This course is part of the (Res)MA History Programme. It is not accessible for BA students.
In this course, students will receive a thorough grounding in Greek and Latin epigraphy. Inscriptions, the subject of epigraphy, are of huge importance for our knowledge of the ancient world; we have thousands upon thousands of inscribed texts, ranging from small graffiti to law codes of several hundred lines. This fascinating material truly constitutes the archival sources for the ancient world (together with papyri).
It is not the intention of this course to turn students into epigraphers: epigraphy is a highly specialized branch of research. Our goal is to be able to locate and use inscriptions (even without knowledge of Latin or Greek), and also to be aware of what epigraphers actually do; only then can we critically use the editions of inscriptions which they produce.

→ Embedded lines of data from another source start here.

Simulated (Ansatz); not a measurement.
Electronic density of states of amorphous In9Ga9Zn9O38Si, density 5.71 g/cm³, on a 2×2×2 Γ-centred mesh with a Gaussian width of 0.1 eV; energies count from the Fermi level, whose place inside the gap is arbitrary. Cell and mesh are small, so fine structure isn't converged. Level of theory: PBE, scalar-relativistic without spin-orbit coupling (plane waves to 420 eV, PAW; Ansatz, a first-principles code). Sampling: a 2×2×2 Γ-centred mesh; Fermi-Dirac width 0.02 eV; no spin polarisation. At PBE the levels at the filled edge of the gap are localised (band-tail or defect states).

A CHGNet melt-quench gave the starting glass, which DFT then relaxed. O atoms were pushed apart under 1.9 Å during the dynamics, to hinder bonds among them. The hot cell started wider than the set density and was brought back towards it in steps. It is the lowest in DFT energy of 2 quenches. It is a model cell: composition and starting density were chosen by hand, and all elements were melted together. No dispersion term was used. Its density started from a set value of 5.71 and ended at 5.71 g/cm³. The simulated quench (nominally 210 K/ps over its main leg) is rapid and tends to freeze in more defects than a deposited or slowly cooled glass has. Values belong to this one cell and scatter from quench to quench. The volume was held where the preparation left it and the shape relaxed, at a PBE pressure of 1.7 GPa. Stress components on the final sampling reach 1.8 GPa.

The way in which this course is organized, it is above all about working with inscriptions. This is very much a hands-on course where you will be locating, reading and interpreting inscribed texts yourself. It is helpful when one has taken part in the more conceptually conceived BA course on inscriptions as a source, but if not (or if previous knowledge has faded somewhat), the basics will be dealt with in a condensed way, also requiring some self study, after which we immediately set to work. It will open up for you a wealth of information about Greek and Roman societies that will be very useful for every paper you will have to write, and for your MA- thesis.
There is no entry test, but everybody will be quizzed before the course as to his/her previous knowledge of epigraphy.
General learning objectives
The student has acquired:
- The ability to independently identify and select sources, using traditional and modern techniques;
- The ability to analyse and evaluate a corpus of sources with a view to addressing a particular historical problem;
- The ability to independently formulate a clear and well-argued research question, taking into account the theory and method of the field and to reduce this question to accessible and manageable sub-questions;
- The ability to independently set up and carry out an original research project that can make a contribution to existing scholarly debates;
- The ability to give a clear and well-founded oral and written report on research results in correct English, when required, or Dutch, meeting the criteria of the discipline;
- The ability to participate in current debates in the specialisation;
- The ability to provide constructive feedback to and formulate criticism of the work of others and the ability to evaluate the value of such criticism and feedback on one’s own work and incorporate it;
- (ResMA only:) The ability to participate in a discussion of the theoretical foundations of the discipline.
Learning objectives, pertaining to the specialisation
The student has acquired:
- Thorough knowledge and comprehension of one of the specialisations or subtracks as well as of the historiography of the specialisation, focusing particularly on the following; epigraphy
- Thorough knowledge and comprehension of the theoretical, conceptual and methodological aspects of the specialisation or subspecialisation in question, with a particular focus on the following; epigraphy.
Learning objectives, pertaining to this Research Workshop
- will get acquainted with the main issues in the field of Greek and Latin epigraphy.
- will acquire knowledge of the relevant apparatus, research methods, catalogues and databases.
- will be able to apply the acquired knowledge and research skills in his or her research
- (ResMA only – students will be able to work with larger and more complex series of inscriptions in comparison to regular MA students; and they have the ability to set up and carry out research from new approaches which raises new questions).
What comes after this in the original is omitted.